But it will only count the number of unique special characters in the string.
How can I change this behavior ?
It should give me 3 and not 1 as I have 3 spaces.
Thanks.
var string = 'hello, i am blue.';
var specialChar = [' ', '!'];
let count = 0
specialChar.forEach(word => {
string.includes(word) && count++
});
console.log(count);
What you are doing is iterating over specialChar, which yields two iterations: the first iteration will check if ' ' is included in the string which is true and thus increments count, and the second iteration will check if '!' is included in the string which is not the case hence you get 1.
What you should actually do is iterate through the string and check if each character is included in the specialChar array. Here is how you can do that with the minimum changes made (the code can be improved and made clearer).
Note: .split("") splits the string to an array of its characters.
var string = 'hello, i am blue.';
var specialChar = [' ', '!'];
let count = 0
string.split("").forEach(char => {
specialChar.includes(char) && count++
});
console.log(count);
Since you're using an array of matches [" ", "!"] you need as an output - and Object with the counts, i.e: {" ": 5, "!": 2}.

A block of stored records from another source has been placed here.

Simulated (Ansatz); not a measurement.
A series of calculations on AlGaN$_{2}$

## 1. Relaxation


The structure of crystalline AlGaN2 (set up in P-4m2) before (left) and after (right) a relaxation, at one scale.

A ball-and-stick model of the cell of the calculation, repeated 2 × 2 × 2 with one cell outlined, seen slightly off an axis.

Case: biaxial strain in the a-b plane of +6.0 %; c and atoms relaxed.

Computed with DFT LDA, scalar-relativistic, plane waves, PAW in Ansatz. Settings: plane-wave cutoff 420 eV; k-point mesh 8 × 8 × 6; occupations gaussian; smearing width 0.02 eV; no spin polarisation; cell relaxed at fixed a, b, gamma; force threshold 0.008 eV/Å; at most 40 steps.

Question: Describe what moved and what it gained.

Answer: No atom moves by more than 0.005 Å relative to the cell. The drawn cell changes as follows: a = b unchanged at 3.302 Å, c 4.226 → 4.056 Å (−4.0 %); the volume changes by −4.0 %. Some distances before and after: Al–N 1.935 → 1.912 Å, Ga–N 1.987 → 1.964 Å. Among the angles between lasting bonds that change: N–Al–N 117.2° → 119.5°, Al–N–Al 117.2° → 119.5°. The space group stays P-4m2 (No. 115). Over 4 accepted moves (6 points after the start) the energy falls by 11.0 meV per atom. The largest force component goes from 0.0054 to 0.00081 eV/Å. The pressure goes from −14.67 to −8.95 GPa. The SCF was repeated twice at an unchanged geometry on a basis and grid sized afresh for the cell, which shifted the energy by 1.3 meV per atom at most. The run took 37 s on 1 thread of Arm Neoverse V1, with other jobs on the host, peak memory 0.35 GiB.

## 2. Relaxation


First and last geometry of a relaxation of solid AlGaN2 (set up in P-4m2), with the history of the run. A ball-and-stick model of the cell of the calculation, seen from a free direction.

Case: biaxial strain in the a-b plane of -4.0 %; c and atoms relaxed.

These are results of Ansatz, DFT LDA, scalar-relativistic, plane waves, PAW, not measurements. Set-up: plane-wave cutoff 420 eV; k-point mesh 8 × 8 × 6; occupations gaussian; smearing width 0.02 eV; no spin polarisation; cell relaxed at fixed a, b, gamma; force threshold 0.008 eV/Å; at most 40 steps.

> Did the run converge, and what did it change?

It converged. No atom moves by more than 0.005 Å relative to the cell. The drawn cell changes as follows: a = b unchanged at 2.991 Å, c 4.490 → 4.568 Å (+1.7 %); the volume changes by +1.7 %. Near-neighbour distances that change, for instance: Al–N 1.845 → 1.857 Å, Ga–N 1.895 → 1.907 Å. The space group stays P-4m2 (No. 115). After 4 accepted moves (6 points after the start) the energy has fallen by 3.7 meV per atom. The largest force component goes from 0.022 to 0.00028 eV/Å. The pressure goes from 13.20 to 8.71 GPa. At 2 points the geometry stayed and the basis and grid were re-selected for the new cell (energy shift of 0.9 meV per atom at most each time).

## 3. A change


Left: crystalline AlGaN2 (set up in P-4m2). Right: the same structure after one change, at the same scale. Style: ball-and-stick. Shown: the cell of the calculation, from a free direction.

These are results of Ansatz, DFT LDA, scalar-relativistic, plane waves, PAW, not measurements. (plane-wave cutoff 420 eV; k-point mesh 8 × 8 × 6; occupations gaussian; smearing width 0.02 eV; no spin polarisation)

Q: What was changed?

Here's two examples, one using String.prototype.match(), and the other using Spread Syntax ... on a String
Using Match
and Array.prototype.reduce() to reduce your initial Array to an Object result
const string = 'hello, i am blue. And this is an Exclamation! Actually, two!';
const specialChar = [' ', '!'];
const regEscape = v => v.replace(/[-[\]{}()*+?.,\\^$|#\s]/g, '\\$&');
const count = specialChar.reduce((ob, ch) => {
ob[ch] = string.match(new RegExp(regEscape(ch), "g")).length;
return ob;
}, {}); // << This {} is the `ob` accumulator object
console.log(count);
Using String spread ...
to convert the string to an array of Unicode code-points sequences / symbols
const string = 'hello, i am blue. And this is an Exclamation! Actually, two!';
const specialChar = [' ', '!'];
const count = [...string].reduce((ob, ch) => {
if (!specialChar.includes(ch)) return ob;
ob[ch] ??= 0;
ob[ch] += 1;
return ob;
}, {}); // << This {} is the `ob` accumulator object
console.log(count);
One way to count characters in a string is to split the string by the character and then count the parts and subtract one.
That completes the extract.